US website InsideEVs published slides from a confidential investor presentation on the Atlantic – a mid-sized plug-in hybrid designed to take on high-end variants of Germany’s executive sedans.
The Atlantic, unveiled in concept form at April’s 2012 New York motor show, was scheduled to enter production later this year and go on sale in the US in around 12 months’ time, but now appears unlikely to hit showrooms before the second half of 2014.
The internal documents reveal the Atlantic’s 300,000 square metre production plant in Wilmington, Delaware will undergo retooling throughout 2012 and 2013, with a production-specification prototype anticipated to begin testing in the middle of 2013.

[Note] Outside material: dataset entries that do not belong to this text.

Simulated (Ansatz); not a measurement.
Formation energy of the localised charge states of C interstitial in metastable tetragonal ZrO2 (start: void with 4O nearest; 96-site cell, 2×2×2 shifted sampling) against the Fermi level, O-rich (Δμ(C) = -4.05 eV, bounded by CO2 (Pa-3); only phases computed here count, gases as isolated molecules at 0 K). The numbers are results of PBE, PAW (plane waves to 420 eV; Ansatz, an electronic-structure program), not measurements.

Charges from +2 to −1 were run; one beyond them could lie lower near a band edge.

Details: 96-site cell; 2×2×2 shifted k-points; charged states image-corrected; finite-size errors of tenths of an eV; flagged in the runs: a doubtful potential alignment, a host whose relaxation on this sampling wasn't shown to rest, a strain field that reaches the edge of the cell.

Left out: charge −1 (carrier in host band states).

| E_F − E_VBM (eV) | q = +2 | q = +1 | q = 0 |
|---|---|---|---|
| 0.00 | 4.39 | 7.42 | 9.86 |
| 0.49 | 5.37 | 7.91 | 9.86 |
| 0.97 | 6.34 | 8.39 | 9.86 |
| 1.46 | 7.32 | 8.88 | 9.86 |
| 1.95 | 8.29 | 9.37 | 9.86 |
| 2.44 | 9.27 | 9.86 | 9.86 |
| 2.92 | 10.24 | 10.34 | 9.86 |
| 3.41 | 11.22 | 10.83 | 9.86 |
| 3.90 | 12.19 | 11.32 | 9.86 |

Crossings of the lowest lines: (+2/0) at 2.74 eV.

When completed, the plant will have an annual capacity of 250,000 vehicles, with the Atlantic capped at 125,000 per year. Fisker’s first and only production car to date, the larger and sportier Fisker Karma, is produced in Finland by Valmet Automotive.
Fisker’s documents identify the BMW 3-Series and 5-Series, the Mercedes-Benz C-Class and E-Class, the Audi S4 and A6, and the Jaguar XF as the Atlantic’s key rivals. The plug-in manufacturer admits its new model will need to be priced between US$50,000-US$60,000 ($50,400-$60,500) to be competitive in that market.
The Fisker Atlantic will employ a BMW-sourced 224kW four-cylinder turbocharged petrol engine as a generator, combining with a lithium-ion battery from Massachusetts-based technology company A123 Systems – the supplier of the Karma’s batteries – and one, or potentially two, electric motors.
Fisker is targeting a 0-100km/h sprint time of 6.5 seconds, just two-tenths adrift of the Karma, and CO2
emissions of just 50 grams per kilometre, which roughly translates to fuel consumption of 2.1 litres per 100km.